1 posted on
12/28/2003 6:00:29 AM PST by
ninenot
To: A. Pole; Willie Green
Please use your bump-lists. I left the sidebars in because they contain some very good links to very useful graphs.
Contrary to its usual style, the Journal-Sentinel did some good homework here and seems to have a grip on the facts.
2 posted on
12/28/2003 6:02:11 AM PST by
ninenot
(So many cats, so few recipes)
To: ninenot
We are probably witnessing the greatest economic boom in the history of the world because of free trade. We are also witnessing the reversal of american and european power to asia, with the asian peoples being better off since all those jobs and factories are now transfering to asia.
To: Willie Green; Wolfie; ex-snook; Cacophonous; Jhoffa_; FITZ; arete; FreedomPoster; Red Jones; ...
She spends her evenings in the factory dormitory in the smoggy industrial boomtown of Dongguan, sharing a room with five other migrants from the inner provinces and reading romance novels. Starting at 8:30 a.m., she works in a crowded concrete complex of 600 workers that clangs at capacity. Not counting breaks to eat, she puts in 10-hour days, six days a week, helping build kitchen appliances sold in U.S. stores under the Nesco brand. She makes 27 cents an hour.
[...]
Deng's post-reform nation has lifted a phenomenal 400 million people out of poverty, the World Bank estimates. "This," said former U.S. Trade Representative Carla Hills, "is the fastest change in human history."
[...]
According to Beijing's economic master plan, China will double its $1.236 trillion-a-year economy in the coming decade. In the following 10 years, it will double it again, Cheng said. By then, China will attain an affluent, or xiaokong, society after more than a century of famine, civil war, Leninism and occupation. Cheng knows the "20-year strategy" sounds like daydreams outside of Asia It is great that the largest nation in the world has chance to move out of poverty in 20 years! But while this is going to happen, United States need to have the "economic master plan"/wise national policy too. Blaming unions, lazy workers, welfare/safety net, regulations and public schools is not enough.
Waiting for the "free market" to make a correction will be way too expensive - the trade can be balanced by the unregulated market through the collapse of US dollar to the level that will make Chinese imports too expensive. It is not feasible socially and politically.

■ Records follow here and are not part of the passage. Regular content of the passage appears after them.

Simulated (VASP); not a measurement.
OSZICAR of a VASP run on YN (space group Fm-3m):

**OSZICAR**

A mad cow problem is a good ilustration of the folly of free market fundamentalism. Freemarketeers preferred voluntary "ban" on feeding cows with carrion over mandating natural the vegetarian diet. Free market will intervene in the end but in a destructive way.
8 posted on
12/28/2003 8:49:15 AM PST by
A. Pole
(pay no attention to the man behind the curtain , the hand of free market must be invisible)
To: ninenot
Our government needs to put some heavy taxes on these products because it won't be long before they no longer have a tax base in this country.
We are witnessing the raping of America.
24 posted on
12/28/2003 9:55:54 AM PST by
boycott
To: ninenot
The USA has a LONG WAY to fall before any of us are kicked out of our comfort zones. Remember when the inflation-adjusted price of tennis balls was so high that players had those clever little pressurized containers in which to preserve them? What were little treasures yesterday have become the worthless junk of today - and I'm not sure we're better off for it.
Sometimes, when Al Queda threatens some sort of massive blow against the US I find myself whimsically thinking..."What are they gonna do, blow us back to the 90's, the 80's... the 70's?" Hey, it wasn't so bad in the 70's as long as they don't reinstate Jimmy Carter's 55 MPH speed limit!" Dear God ... it just occurred to me, maybe Al Queda is planning the RETURN OF DISCO!!!???
In all seriousness I will suggest one omninous aspect of current trends, though, which is the potential for massive corrections in the US real estate market.
36 posted on
12/28/2003 10:36:08 AM PST by
The Duke
To: ninenot; A. Pole; Willie Green
America on short path to slippery slide to own Communist experience...one closed factory at a step. Poor peoples vote Communist, always...stupid Free Traders not understand simple rule...or maybe they do and want results.
To: Lazamataz
Ping.
58 posted on
12/28/2003 4:19:28 PM PST by
ninenot
(So many cats, so few recipes)
To: ninenot
"How can you compete with $70 a month, plus room and board, compared to my employees who make that in less than a day?"Drumm bristled with exasperation. "What they are making now is what I was making when I started work in 1943: 25 cents an hour."
We are witnessing the planned destruction of the American middle-class.
The Republicans, Democrats and communist China walk hand in hand as one in this endeavor.